Mr Laurence made a number of submissions supporting that interpretation. First, he referred to the fact that section 119(6)(b) of the 1980 Act expressly required the decision-maker to consider the effect of the order on other land served by the footpath (i.e. land other than that of the landowner in whose interests it was expedient to make the order). The express requirement to have regard to the effect on other land impliedly excluded consideration of the effect on the land of the landowner in whose interests it was expedient to make the order. Secondly, he submitted that it was improbable that the draftsman would have omitted any express reference to the interests of the landowner in whose interests it was expedient to make the order if was intended that those interests could be taken into account at the third stage.

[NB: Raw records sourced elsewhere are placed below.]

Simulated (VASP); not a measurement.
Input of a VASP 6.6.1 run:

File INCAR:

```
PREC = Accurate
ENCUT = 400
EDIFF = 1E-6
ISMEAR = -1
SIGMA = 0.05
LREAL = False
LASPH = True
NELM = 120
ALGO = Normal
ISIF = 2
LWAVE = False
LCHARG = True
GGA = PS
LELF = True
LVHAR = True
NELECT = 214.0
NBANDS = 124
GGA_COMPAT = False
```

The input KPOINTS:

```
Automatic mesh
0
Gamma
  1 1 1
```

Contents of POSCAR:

Thirdly, Mr Laurence submitted that no significance should be attached to the use of the word “expedient” in section 119(6) of the 1980 Act and that word did not suggest that the third stage involved a broad discretion or judgment on the part of the decisionmaker having regard to a wider range of consideration than referred to in that subsection. Even if the decision-maker was confined to considering the factors in paragraphs (a) to (c), the decision-maker would still have a discretion as to whether to confirm based on the view formed of those factors. Fourthly, he submitted that there was nothing to indicate that the interests of the landowner or the public were sufficiently important that they had to be considered again at the third stage of the confirmation exercise after having been considered at the first stage. Fifthly, he submitted that the public interest in diversion was catered for at the second stage (whether the diversion would make the path substantially less convenient to the public) and within section 119(6)(a) of the 1980 Act which required consideration of the effect of the diversion on the public enjoyment of the path. There was no other relevant public interest in play and, therefore, nothing to suggest that the third stage envisaged by sub-section 119(6) of the 1980 Act should be seen as involving a balancing exercise weighing factors other than those specified in paragraphs (a) to (c). Sixthly, he indicated that there may be cases where the owner of land over which the path was to be diverted would be able to show that the effect on that land would be adverse (even taking into account the possibility of the payment of compensation). That landowner ought to be able to require the decision-maker to refuse to confirm the order and the decision-maker ought not be entitled to balance the effect on that landowner against the interests of the landowner whose land the path currently crosses. Finally, Mr Laurence and Mr Adamyk relied on provisions enacted after section 119 of the 1980 Act was enacted to assist in resolving what was said to be ambiguity in that subsection.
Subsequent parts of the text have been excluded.